Investing for the long haul

Young investors need discipline to build nest egg

Your last college keg party is a distant but distinct memory, you’re still slightly awed that you’re getting a regular paycheck and you’ve relied largely on water cooler gossip to determine how to proceed on your 401(k).

You’re a grown-up, but barely. And you have two grown-up questions: how much should you know about investing? And should you even bother to get more involved now, with the market looking like a roller coaster you’d much rather not ride?

Financial advisors agree: A lot, and yes.

Despite cringe-inducing quarterly statements, young adults may be in the best situation when it comes to investing. They may not have money, but they have lots of time.

“If you’re 26, you’ve easily got 40 years of saving in front of you for financial independence,” said Jeffrey Mehler, a Centerbrook, Conn., financial adviser. “Don’t think of it in terms of how much you’ll have next year, think of how much you’ll have 30 years from now.”

Vanguard’s Web site offers its own hypothetical scenario to demonstrate how much young adults stand to gain by investing now:

According to the demonstration, Dawn begins investing $2,000 a year every year from when she’s 25 to 35. She stops investing then. Dave, meanwhile, starts investing $2,000 a year every year from age 35 to 65.

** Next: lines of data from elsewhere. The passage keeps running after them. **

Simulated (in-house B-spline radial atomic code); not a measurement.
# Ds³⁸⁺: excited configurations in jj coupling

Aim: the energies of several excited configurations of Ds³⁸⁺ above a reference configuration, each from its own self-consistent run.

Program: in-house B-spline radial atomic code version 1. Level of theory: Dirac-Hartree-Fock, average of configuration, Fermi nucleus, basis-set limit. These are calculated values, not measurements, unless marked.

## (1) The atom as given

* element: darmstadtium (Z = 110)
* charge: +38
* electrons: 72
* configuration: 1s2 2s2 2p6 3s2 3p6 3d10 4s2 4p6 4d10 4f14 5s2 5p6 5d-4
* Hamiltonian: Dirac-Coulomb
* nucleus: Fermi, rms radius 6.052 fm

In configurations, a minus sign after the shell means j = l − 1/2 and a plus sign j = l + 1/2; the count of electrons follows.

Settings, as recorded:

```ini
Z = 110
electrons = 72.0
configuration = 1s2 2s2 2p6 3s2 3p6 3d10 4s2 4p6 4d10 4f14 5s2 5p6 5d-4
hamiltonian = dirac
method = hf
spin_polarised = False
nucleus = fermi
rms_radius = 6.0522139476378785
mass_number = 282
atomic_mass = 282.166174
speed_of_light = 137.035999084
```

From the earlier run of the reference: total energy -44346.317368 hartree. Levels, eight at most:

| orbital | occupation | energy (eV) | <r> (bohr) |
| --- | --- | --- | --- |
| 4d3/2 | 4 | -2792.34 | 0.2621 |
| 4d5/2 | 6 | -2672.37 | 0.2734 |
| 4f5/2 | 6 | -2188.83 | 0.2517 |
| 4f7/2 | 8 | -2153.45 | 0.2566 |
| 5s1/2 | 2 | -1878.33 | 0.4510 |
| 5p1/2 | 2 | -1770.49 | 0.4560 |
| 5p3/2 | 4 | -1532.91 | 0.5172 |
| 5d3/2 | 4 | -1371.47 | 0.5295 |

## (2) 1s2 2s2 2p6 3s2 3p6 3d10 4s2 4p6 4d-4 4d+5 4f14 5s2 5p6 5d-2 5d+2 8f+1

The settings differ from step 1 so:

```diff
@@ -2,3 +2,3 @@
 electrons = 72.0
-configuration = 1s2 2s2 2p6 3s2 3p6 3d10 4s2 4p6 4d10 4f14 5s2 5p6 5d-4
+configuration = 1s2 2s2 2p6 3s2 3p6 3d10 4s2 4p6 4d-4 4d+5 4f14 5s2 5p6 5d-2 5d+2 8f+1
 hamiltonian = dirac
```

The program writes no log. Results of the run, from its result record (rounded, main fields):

At 65, Dawn, who has invested only $20,000, has $314,870. Dave, who has invested $60,000 over 30 years has $244,692. Dawn, it concludes, has gained more by starting early.

If she’d continued saving $2,000 a year every year, she would have $559,562.

The moral, repeated by financial adviser after financial adviser: start early, keep plugging away, and in the end, you’ll be OK.

“The investor who faithfully puts away a couple hundred a month to a halfway good mutual fund or even index fund will find themselves wealthy beyond belief by the time they’re in their late 50s,” said Curt Weill of Weill Capital Management in Palo Alto, Calif. “After all, the corollary of getting rich quick is getting poor quick.”

Lou Stanasolovich of Legend Financial Services in Pittsburgh, Pa., offers a three-step guide for young adults:

l Save, save, save. Build up an emergency reserve fund that will pay at the minimum for three months of expenses, but preferably for six months. Put that money in a good money market fund or mutual fund.

l After you have the money saved, then worry about paying off debt. “If you pay down debt and have no cash, you could have a problem,” he said. “If you have cash, you can tide yourself over for a while.”

l After that, put the maximum amount into a 401(k) that the company will match. If they’ll match on the first six percent of your income, go to the match. After that, put your money into a Roth IRA. When you eventually take that money out, it will be tax-free.

Before playing around with your retirement plan, financial advisers recommend learning all they can about investing. Too many young adults, they say, listen to co-workers or human resources people for advice without educating themselves about their money.

They recommend subscribing to financial magazines, taking classes or going to Web sites such as www.morningstar.com or www.vanguard.com and walking through some of their basic instructions on investing.

When Maria Valakos, 29, of New London, Conn., lost big in her 401(k), she realized she needed to know more about investing.

“It became really important for me to know where I was putting my money,” she said.

So on her 25th birthday, her parents gave her the best present she’d ever got: a visit with their financial adviser. Now she sees Mehler, her fee-only adviser, about once a year. They review her investments and are talking about how she can best invest her money for her 1-year-old son’s education. They’ve also developed a living will.

“As a young adult, you don’t think 20, 30 years down the line,” she said. “You’re thinking about today and how can you improve your career.”

Mehler advises young investors who are jarred by the current financial news to “shut off CNN” and other financial news programs. Then, after picking what they want to save, and investing in their 401(k) or Roth IRA, they should not look at their statements more than once a year.

“It’s not about doing it differently,” he said. “It’s about having discipline for 30 years.”